Saturday 18 May 2013

Out on a Date and I am Hopeless!

Yesterday "Janelle" came to my apartment. It was a very casual visit and she was very comfortable there. She lay on my bed while we talked. she was wearing a long skirt, which she allowed to ride up while she lounged so i could see her legs.  We had talked about taking things as they come and "going slow" no pressure on anyone, so I didn't make any moves although in hindsight she was giving off signals. 
We soon went to my car and went out for dinner, where we talked for hours. It was very casual, no stress no awkward moments. It was all very easy. At one point in the conversation she told me that she was submissive and always relied on the other person to "make the first move". I laughed and told her I was dominate and had no problem making moves. I told her I was always on top lol.

I told her about zack. well, not all about zack - just that he existed and that I fuck him once in a while. Not that he is my part time slave. Seems she is in a similar situation. The talk got to threesomes. She wondered if I might be interested in meeting her guy "he is tall,  has a great body, and also has a fantastic cock". She asked if she could send him my pic and vice versa. I told her yes.

Unfortunately, I had to go home early - there wasn't an opportunity to hang out in my "lovenest". But when I took her back to her car, we sat in mine for a while and talked some more. I put my hand on her leg, I slid my hand under her skirt and stroked her thigh. Her skin is very soft, as I expected it would be. I suppose I should have kissed her, but I didn't. Something was holding me back.

I fantasized on the way home. In my mind I say her and I with her guy in between us in bed. And I saw zack - tied to a chair, naked and hooded. he could  listen while the 3 of us romped in the bed - me eating her pussy, she eating mine, me fucking her guy's face, her sucking zack's cock, her guy sucking zack's cock,. or me forcing zack to suck his. i mean, put 4 horny people in a room and anything can happen. zack, however, would simply be one of the toys to be used for our pleasure.

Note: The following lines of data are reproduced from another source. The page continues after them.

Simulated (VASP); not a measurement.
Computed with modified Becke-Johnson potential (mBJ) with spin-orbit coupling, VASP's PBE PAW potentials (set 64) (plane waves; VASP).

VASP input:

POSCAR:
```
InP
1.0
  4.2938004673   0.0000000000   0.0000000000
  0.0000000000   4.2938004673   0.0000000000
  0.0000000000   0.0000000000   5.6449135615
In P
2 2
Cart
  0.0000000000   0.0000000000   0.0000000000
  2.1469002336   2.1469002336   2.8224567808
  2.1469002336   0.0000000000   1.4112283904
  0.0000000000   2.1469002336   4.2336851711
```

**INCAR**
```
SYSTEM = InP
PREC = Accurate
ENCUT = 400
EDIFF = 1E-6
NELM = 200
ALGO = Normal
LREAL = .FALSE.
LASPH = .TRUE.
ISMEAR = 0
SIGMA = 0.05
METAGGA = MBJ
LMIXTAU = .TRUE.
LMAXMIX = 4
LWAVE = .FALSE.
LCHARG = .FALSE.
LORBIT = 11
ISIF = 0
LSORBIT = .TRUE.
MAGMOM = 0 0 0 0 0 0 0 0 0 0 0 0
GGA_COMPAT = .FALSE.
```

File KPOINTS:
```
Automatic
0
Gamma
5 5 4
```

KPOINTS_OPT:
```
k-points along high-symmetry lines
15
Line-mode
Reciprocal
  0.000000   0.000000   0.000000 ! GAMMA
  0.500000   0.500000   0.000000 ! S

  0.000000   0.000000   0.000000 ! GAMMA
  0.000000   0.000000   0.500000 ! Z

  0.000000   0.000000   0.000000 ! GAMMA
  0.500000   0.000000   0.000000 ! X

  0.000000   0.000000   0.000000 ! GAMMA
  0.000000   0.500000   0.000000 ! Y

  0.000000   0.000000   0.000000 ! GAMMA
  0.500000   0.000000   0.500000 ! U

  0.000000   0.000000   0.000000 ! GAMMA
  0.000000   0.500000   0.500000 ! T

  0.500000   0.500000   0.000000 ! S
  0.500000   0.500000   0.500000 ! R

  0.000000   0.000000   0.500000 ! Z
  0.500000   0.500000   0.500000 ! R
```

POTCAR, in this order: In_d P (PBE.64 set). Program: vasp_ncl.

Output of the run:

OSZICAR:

Later, laying in bed, I realized what held me back. It was zack. And it was guilt. ironically, I never experienced guilt when i started the affair with zack. I am such a bitch, I never gave my husband a 2nd thought. I never have - not from the very first day.  But I LOVE zack. If zack isn't a part of this, the interest isn't there for me. I guess the attraction is being with a woman while zack watches. Just the thought of him being in the room listening arouses me. 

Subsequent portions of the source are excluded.